While there is evidence of modest declines in childhood obesity rates in some parts of the country, the changes are due largely to steps taken before the first lady launched "Let's Move" in February 2010.

With the program entering its fourth year, Mrs. Obama heads out Wednesday on a two-day promotional tour with stops in Mississippi, Illinois and Missouri. She has been talking up the program on daytime and late-night TV shows, on the radio and in public service announcements with Big Bird. She also plans discussions next week on Google and Twitter.

"We're starting to see some shifts in the trend lines and the data where we're starting to show some improvement," the first lady told SiriusXM host B. Smith in an interview broadcast Tuesday. "We've been spending a lot of time educating and re-educating families and kids on how to eat, what to eat, how much exercise to get and how to do it in a way that doesn't completely disrupt someone's life."
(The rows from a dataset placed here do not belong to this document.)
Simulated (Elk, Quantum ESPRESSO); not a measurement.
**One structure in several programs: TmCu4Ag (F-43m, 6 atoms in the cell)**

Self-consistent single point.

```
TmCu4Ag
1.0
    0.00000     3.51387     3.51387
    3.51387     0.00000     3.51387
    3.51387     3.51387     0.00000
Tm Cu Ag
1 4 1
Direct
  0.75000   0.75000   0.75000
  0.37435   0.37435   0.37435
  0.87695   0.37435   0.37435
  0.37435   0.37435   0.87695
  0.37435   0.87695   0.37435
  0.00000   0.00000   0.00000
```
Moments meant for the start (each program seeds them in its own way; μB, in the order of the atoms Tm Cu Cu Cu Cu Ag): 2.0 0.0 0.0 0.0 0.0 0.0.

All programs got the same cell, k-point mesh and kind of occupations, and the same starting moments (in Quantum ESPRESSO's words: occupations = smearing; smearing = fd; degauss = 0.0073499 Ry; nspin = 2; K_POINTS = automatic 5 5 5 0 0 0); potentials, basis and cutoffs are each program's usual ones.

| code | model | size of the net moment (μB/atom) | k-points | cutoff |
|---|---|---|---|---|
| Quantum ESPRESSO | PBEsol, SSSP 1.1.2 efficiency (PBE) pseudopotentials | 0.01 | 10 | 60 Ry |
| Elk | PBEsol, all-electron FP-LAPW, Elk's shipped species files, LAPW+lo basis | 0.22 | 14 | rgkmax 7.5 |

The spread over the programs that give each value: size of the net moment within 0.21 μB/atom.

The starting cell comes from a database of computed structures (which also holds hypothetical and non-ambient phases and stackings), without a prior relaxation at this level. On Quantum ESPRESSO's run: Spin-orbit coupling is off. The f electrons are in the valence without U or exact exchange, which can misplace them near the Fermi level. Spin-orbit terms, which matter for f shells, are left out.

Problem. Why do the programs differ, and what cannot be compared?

Larry Soler, president and chief executive of the Partnership for a Healthier America, said Mrs. Obama has "been the leader in making the case for the time is now in childhood obesity and everyone has a role to play in overcoming the problem." The nonpartisan, nonprofit partnership was created as part of "Let's Move" to work with the private sector and to hold companies accountable for changes they promised to make.

Conservatives accused Mrs. Obama of going too far and dictating what people should ? and shouldn't ? eat after she played a major behind-the-scenes role in the passage in 2010 of a child nutrition law that required schools to make foods healthier. Former Alaska Gov. Sarah Palin, the Republican Party's vice presidential nominee in 2008, once brought cookies to a school and called the first lady's efforts a "nanny state run amok."

Other leaders in the effort, such as New York Mayor Michael Bloomberg, have felt the backlash, too. Last fall, Bloomberg helped enact the nation's first rule barring restaurants, cafeterias and concession stands from selling soda and other high-calorie drinks in containers larger than 16 ounces.

Despite the criticism, broad public support exists for some of the changes the first lady and the mayor are advocating, according to a recent Associated Press-NORC Center for Public Affairs Research poll.

More than eight in 10 of those surveyed, 84 percent, support requiring more physical activity in schools, and 83 percent favor government providing people with nutritional guidelines and information about diet and exercise. Seventy percent favor having restaurants put calorie counts on menus, and 75 percent consider overweightness and obesity a serious problem in this country, according to the Nov. 21-Dec. 14 survey by telephone of 1,011 adults.

Food industry representatives say Mrs. Obama has influenced their own efforts.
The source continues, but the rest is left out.